What’s going wrong at Northampton?

Fifth, First and Champions, so reads Northampton’s finishing position in the last three Aviva Premiership Seasons. The Franklin Gardens faithful are forever expectant of results to match those of their feline East Midlands neighbours. Judging by the Saints form in the opening nine rounds of the season, those heights appear unassailable, having picked up only twenty points and lost to Newcastle, Harlequins and Wasps along the way. Scraped wins against Gloucester, Exeter and Worcester did not convey the sense of a team on the up, either. Instead Northampton lie seventh in the table with nearly half the season gone and the problems are stacking up.

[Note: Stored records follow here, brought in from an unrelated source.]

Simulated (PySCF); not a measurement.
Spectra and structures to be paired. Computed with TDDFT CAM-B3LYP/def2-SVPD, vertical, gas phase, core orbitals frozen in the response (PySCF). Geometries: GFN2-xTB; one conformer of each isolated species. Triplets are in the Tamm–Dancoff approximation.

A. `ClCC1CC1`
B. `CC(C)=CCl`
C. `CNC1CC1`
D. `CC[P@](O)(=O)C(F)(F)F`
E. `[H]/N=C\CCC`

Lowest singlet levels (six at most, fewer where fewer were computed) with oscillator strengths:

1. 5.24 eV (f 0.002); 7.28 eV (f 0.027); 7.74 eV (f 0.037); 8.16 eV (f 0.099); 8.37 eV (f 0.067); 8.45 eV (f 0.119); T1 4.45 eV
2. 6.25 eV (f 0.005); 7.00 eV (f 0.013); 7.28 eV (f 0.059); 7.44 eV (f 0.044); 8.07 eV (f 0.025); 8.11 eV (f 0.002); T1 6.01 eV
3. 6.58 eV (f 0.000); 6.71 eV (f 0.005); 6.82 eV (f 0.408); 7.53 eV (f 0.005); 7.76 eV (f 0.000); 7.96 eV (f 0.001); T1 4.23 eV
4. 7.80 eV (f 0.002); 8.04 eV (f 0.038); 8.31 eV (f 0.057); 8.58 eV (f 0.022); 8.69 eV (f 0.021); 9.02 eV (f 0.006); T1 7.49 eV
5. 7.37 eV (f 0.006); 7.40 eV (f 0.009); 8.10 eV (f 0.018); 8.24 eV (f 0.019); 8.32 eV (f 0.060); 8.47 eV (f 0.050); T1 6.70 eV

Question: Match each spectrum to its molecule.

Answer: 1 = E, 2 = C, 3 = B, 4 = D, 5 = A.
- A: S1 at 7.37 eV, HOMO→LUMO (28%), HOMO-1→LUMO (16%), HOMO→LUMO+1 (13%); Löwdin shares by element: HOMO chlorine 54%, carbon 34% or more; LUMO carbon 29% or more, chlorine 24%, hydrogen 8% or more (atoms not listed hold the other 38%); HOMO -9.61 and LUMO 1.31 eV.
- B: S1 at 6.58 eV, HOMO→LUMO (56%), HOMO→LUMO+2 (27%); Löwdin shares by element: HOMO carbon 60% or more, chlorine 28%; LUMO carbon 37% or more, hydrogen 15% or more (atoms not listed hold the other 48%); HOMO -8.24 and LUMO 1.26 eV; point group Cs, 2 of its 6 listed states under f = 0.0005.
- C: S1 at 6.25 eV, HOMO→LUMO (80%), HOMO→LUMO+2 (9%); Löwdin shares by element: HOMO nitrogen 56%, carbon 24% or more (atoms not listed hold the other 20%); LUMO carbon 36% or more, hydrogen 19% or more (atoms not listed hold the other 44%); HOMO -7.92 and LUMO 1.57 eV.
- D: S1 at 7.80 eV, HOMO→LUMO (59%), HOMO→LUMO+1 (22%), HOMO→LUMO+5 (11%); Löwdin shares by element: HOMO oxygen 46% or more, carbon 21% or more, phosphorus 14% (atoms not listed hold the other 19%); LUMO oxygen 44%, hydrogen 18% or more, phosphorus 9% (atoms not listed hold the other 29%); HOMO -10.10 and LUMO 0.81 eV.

Firstly, discipline. I won’t labour this point as I believe the IRB’s new regulations regarding head contact in general play are myopic at best. As a rugby supporter who grew up watching Danny Grewcock ferociously hitting rucks and Springbok indiscretions aplenty, I cannot help wondering whether the IRB has become so scared of the possible results of concussion legal cases that it has employed a knee-jerk reaction, which could change the game we love out of sight in ten years. Still, this is off point. In Northampton’s most recent match at home to Newcastle, they had prop Kieran Brookes sent off whilst clearing out at the ruck, and inadvertently making contact with Scott Lawson’s head. Credit to Lawson, he did not make a deal of it and it was to Jim Mallinder’s disapprobation that Brookes was given his marching orders just before half time. This is nothing new however, with Callum Clark having been stupidly sin-binned against Worcester the week before, an action that very nearly led them to losing the match. As a matter of urgency then, Mallinder needs to address the red-mist element within his dressing room and instil the importance of remaining on the pitch to his players, who lack the star power to cope a man down for extended periods.

Secondly, there has been a lack of investment at the Saints in the playing squad over the last couple of years. In the last window, Saints signed a desperately needed eight to replace the much-missed Samu Manoa in the form of Louis Picamoles. Their other signings though give the impression of speculation purchases rather than a dedicated plan to improve the team. Letting Kahn Fotuali’i leave was also a bad oversight. Similarly, during the summer of 2015, a few gems were found such as Paul Hill and the reliable Michael Patterson, but the others, Victor Matfield, Pat Howard and Tom Kessell among them, could not compensate for the losses of Manoa and Phil Dowson. If Northampton are to begin firing again, the back division needs an urgent injection of international quality, with Jamie Elliott, Tom Collins and Luther Burrell appearing as followers, rather than leaders in the absence of George North and George Pisi during the Autumn Internationals.

Amongst those underperforming backs, one in particular deserves criticism for his performance against Newcastle, and that is scrum-half Tom Kessell. Although admittedly third-choice at the club, Kessell failed to control the game against Newcastle, his passing technique often acting as hindrance to his team’s limited forward momentum. His tendency to pass above head height is particularly worrying, as not only does it force players to check when running onto the ball, but it also increases the likelihood of unforced errors, as Mike Heywood discovered in the dying stages of the game. All players have off days and this article is not designed as a personal attack, and yet if Kessell wants to remain with the Saints, I would not be surprised to find him putting in extra hours this week under the floodlights.

Finally, an attack coach to replace the recently departed Alex King is desperately required to reverse the slide of the Saints’ once famed attack into a state beyond disrepair. Admittedly, at this time of the season, top-level coaches are hard to come by, but the results have not picked up since King left, but dropped off and Alan Dickens and Mallinder appear unable to cope. In the professional era, to achieve the heights aspired to by the Saints, an inventive, but stable coaching set-up is invaluable to ensure that the backline remains fluent and adaptive throughout the season, with an understanding of developing players and those that can be counted upon week-in-week-out. Northampton are not there currently and that’s just one of the reasons why they are struggling.